Appearing in JNREL Vol. 22 No. 2, this comment was written by former Comments Editor Ashley Owens. This abstract was written by staff member Tanner James.
Few legal terms elicit an impassioned response comparable to that inspired by "eminent domain." When discussing the governmental power to take possession of private, real property, the reactions are as varied and intense as one might imagine. Given this volatility, courts are faced with a delicate balancing act when defining the terms and limits of this power and its interpretation.
In Metropolitan Water District v. Campus Crusade for Christ, Inc., 161 P.3d 1175 (Cal. 2007), the California Supreme Court undertook the task of defining the role of judge and jury in determining damages (i.e., compensation) in eminent domain actions. At issue was the question of who should decide what constitutes "the highest and most profitable use to which the property might be put in the reasonably near future." Specifically, when property would require rezoning in order to achieve its "highest and most profitable use," who is to decide whether the possibility of rezoning is sufficient to justify damages based on the planned use of the property?

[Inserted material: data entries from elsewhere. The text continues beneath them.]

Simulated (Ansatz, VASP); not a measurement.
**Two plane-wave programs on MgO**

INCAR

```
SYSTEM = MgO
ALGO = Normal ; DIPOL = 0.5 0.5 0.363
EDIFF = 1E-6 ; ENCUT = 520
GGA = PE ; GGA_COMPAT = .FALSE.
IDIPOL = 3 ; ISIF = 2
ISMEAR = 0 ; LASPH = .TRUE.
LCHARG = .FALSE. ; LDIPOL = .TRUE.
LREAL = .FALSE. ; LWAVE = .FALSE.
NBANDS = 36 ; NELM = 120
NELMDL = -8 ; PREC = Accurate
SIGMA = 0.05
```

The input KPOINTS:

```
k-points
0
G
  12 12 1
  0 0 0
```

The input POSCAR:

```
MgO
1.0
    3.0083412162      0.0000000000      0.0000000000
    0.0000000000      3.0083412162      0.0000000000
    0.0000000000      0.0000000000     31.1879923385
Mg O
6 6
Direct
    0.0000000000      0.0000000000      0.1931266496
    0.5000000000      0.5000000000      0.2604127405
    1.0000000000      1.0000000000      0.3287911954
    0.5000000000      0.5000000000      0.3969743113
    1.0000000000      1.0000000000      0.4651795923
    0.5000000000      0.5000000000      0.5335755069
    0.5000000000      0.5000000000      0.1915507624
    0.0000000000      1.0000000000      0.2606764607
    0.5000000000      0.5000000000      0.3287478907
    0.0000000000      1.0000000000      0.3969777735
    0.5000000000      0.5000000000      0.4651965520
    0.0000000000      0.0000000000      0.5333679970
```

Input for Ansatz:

In a reversal of the lower court, the California Supreme Court held that the jury must be presented any evidence that would show a "reasonable probability" of rezoning. Furthermore, the court held that the question of rezoning-probability should be submitted to the fact-finders if a reasonable juror could find that rezoning is likely. This holding effectively establishes the judge as a gatekeeper, while also granting substantial power to the jury to determine the extent of damages.
The implications of this case are, appropriately, subject to criticism from both poles. While the damages awarded may increase as a result of jury control, the judge still retains the power to exclude certain damages as the ultimate gatekeeper.